PM’s Plan To Axe Housing Benefit For The Young
Hundreds of thousands of young people could lose their housing benefit under a series of radical welfare reforms revealed by David Cameron.
The suggested shake-up would see the removal of most of the £1.8bn in housing benefits paid to 380,000 under 25s – worth an average £90 a week – forcing them to support themselves or live with parents.
Also among the measures is a plan to stop the £70-a-week dole payment for individuals deemed not to be trying hard enough to get work.
And the overhaul could also see a hard core of unemployed people forced to do community work after two years – or lose all their benefits.
It comes as it emerged Mr Cameron’s flagship ‘big society’ had been lambasted by the Archbishop of Canterbury.
The proposed changes to the welfare system are due to be laid out by the Prime Minister in a speech on Monday.
But in an interview with the Mail on Sunday, he insisted the existing system was giving the wrong incentives and urged more action to prevent feckless families relying on state handouts.

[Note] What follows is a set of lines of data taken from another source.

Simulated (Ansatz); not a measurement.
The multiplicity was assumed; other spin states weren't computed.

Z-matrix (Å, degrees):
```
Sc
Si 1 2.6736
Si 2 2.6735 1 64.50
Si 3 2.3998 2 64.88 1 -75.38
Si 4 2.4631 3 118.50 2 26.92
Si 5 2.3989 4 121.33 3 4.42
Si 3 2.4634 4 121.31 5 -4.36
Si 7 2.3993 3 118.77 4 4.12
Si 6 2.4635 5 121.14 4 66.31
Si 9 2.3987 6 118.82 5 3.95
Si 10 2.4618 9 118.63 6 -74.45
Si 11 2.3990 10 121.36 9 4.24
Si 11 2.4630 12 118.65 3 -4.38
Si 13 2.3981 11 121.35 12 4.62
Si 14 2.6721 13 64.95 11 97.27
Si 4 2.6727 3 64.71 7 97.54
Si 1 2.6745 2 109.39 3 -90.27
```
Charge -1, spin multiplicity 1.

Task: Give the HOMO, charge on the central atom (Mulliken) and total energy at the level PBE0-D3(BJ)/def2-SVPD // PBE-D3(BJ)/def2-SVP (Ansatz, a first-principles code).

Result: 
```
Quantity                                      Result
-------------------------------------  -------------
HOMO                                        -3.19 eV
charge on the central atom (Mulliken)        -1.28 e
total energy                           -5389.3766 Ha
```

According to the newspaper, ministers are also looking again at plans to limit child benefit to a couple’s first three children – although Mr Cameron will stop short of raising the idea.
The Prime Minister said the existing benefits system was “sending out strange signals on working, housing and families”.
“A couple will say, ‘We are engaged, we are both living with our parents, we are trying to save before we get married and have children and be good parents,” he said.
“‘But how does it make us feel, Mr Cameron, when we see someone who goes ahead, has the child, gets the council home, gets the help that isn’t available to us?’.
“One is trapped in a welfare system that discourages them from working, the other is doing the right thing and getting no help.”
“We are spending nearly £2bn on housing benefit for under-25s – a fortune. The system currently sends the signal you are better off not working, or working less.”
The Prime Minister’s hard line on benefits could exacerbate strains with Liberal Democrat coalition partner Nick Clegg, after a damaging recent split over proposals to axe GCSEs.